Reviewed by Paul Quinton
It’s been seven years since Bruce graced the stages of the UK, and even more alarmingly, 35 years since he last played Villa Park, on 1988’s ‘Tunnel of Love’ tour. This time around, we’re nearing the end of a two-month European tour, and as far as Birmingham was concerned, curfews and similar restrictions, matched with the Boss’ habit of playing shows of three hours and longer, mean that his shows have an early start, even with no support, with this one beginning at 7.15.
There’s no big introductory fanfare or music, the band just enter the stage one by one, bearing in mind this does take a minute or two as the E Street Band has 18 members these days. Each one gets their own cheer, although there are noticeably bigger welcomes for the older members of the band, like Miami Steve, Roy Bittan, Nils Lofgren, Gary Tallent and Max Weinberg, although Jake Clemens also had a huge cheer. Bruce himself brings up the rear, with the first of the innumerable cries of ‘Bro-o-o-o-o-ce echoing around Villa Park. Apart from a brief nod to the crowd, the band went straight into ‘No Surrender’, but first impressions were that the sound wasn’t quite right, Springsteen’s vocals being a little low in the mix, but this was soon cured and for an outdoor show, the sound was otherwise pretty decent throughout the set.
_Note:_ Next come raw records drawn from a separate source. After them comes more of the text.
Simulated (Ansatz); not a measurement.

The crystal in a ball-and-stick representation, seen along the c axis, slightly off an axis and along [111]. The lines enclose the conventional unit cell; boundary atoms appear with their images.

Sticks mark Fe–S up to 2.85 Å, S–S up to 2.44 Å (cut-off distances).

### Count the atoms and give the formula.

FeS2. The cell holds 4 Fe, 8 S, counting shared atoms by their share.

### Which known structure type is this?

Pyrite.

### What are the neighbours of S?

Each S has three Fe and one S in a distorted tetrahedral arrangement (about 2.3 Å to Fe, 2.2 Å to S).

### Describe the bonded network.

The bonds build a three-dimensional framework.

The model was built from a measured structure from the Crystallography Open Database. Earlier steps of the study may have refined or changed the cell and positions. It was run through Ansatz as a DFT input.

Apart from his soul covers album, Only The Strong Survive, Bruce’s last studio album was 2020’s Letter To You, and songs from that were featured in the first part of the set, interspersed with older songs. There was a brisk ‘Prove It All Night’, with Springsteen making the first of many journeys to the barrier to slap the hands of the front row, and the first real crowd participation in ‘Out In The Street’. It felt like everyone, band and audience, were getting well warmed up at this point, and for long standing and serious Bruceologists, following that with ‘Candy’s Room’ was an early high point. But then came something of a flat spot in the show, with an extended ‘Kitty’s Back’, which included a solo from almost everyone in the band. In all honesty, it’s easy to suspect that this may have been to include a break in the set and while the song’s been performed a lot over the years, it doesn’t feature on many ‘Greatest Hits’ or ‘Best of…’ compilations, and you could feel the atmosphere slackening a little, even when he followed that with ‘Nightshift’, from the soul album. A great song, brilliantly sung between Bruce and keyboard player and percussionist Curtis King, but it did little to get the gig going again.
The same happened shortly afterwards, when a rousing ‘Mary’s Place’ was followed by another deep cut, ‘The E Street Shuffle’, and it was noticeable that there wasn’t as much crowd interaction as on previous shows, no taking requests from the crowd, and possibly less spontaneity, but when ‘E Street Shuffle’ was followed by a sublime ‘My Hometown’, and an even better ‘The River’, after which Bruce gave his harmonica to a girl in the front row, you could feel things getting back on track. There was a more serious moment, when Bruce mentioned the death of a former bandmate, from one of his early bands before he was signed as a solo artist, when he realised that he was the only one from that early band still with us, and dedicated a gentle ‘Last Man Standing’ to his memory. This gave way to ‘Backstreets’, then another highlight, ‘Because the Night’. He did slip in another pair of deeper cuts at this point, the title track of the Wrecking Ball album, and ‘She’s The One’, which is the song unlucky enough to follow the title track on Born to Run, but it’s a great song that had the crowd dancing, and it was really at this point that the show took flight, and became the show you always wanted it to be. ‘The Rising’ was as inspirational as ever, then ‘Badlands’ and an epic ‘Thunder Road’ brought the main set to a triumphant close.
Obviously, there was an encore, but this wasn’t a brief run through of an old favourite, then a wave goodbye, this was a seven song, forty-five minute epic, almost a second half of the show. ‘Born in the USA’ was received joyously by the crowd, then, even better, a tumultuous ‘Born to Run’, which brought even those in the stands to their feet and 35,000 people clenching their fists, punching the air and ‘Whoa-ohing’ for all they were worth. Another deep into the deeper tracks for ‘Bobby Jean’, then back to the singalongs for ‘Glory Days’ and a stellar ’Dancing In the Dark’, although this time around there was no plucking people out of the crowd to swing a shoe with. The almost autobiographical ‘Tenth Avenue Freeze Out’, including introducing this majestic band to the crowd, seemed to end things, with them taking a bow and exiting, but Bruce remerged on his own, to give a brief acoustic version of ‘I’ll See You In My Dreams’ and say a final goodbye.
If parts of the show had their flatter spots, the last part, especially the encore, was almost worth the ticket price in itself. Some performers have this magic ability to put on a huge spectacular show while also making you feel like you are in a small club, and although, compared to previous years, this was a less spontaneous, more streamlined show, it was still one of the greatest performers in rock history doing his stuff. This might even be the last time he graces our stages, at least on a lengthy tour like this, but he’s still someone you should see at least once. Three hours of one of the finest songwriters and performers there’s been, with an exceptional band behind him. It was some night.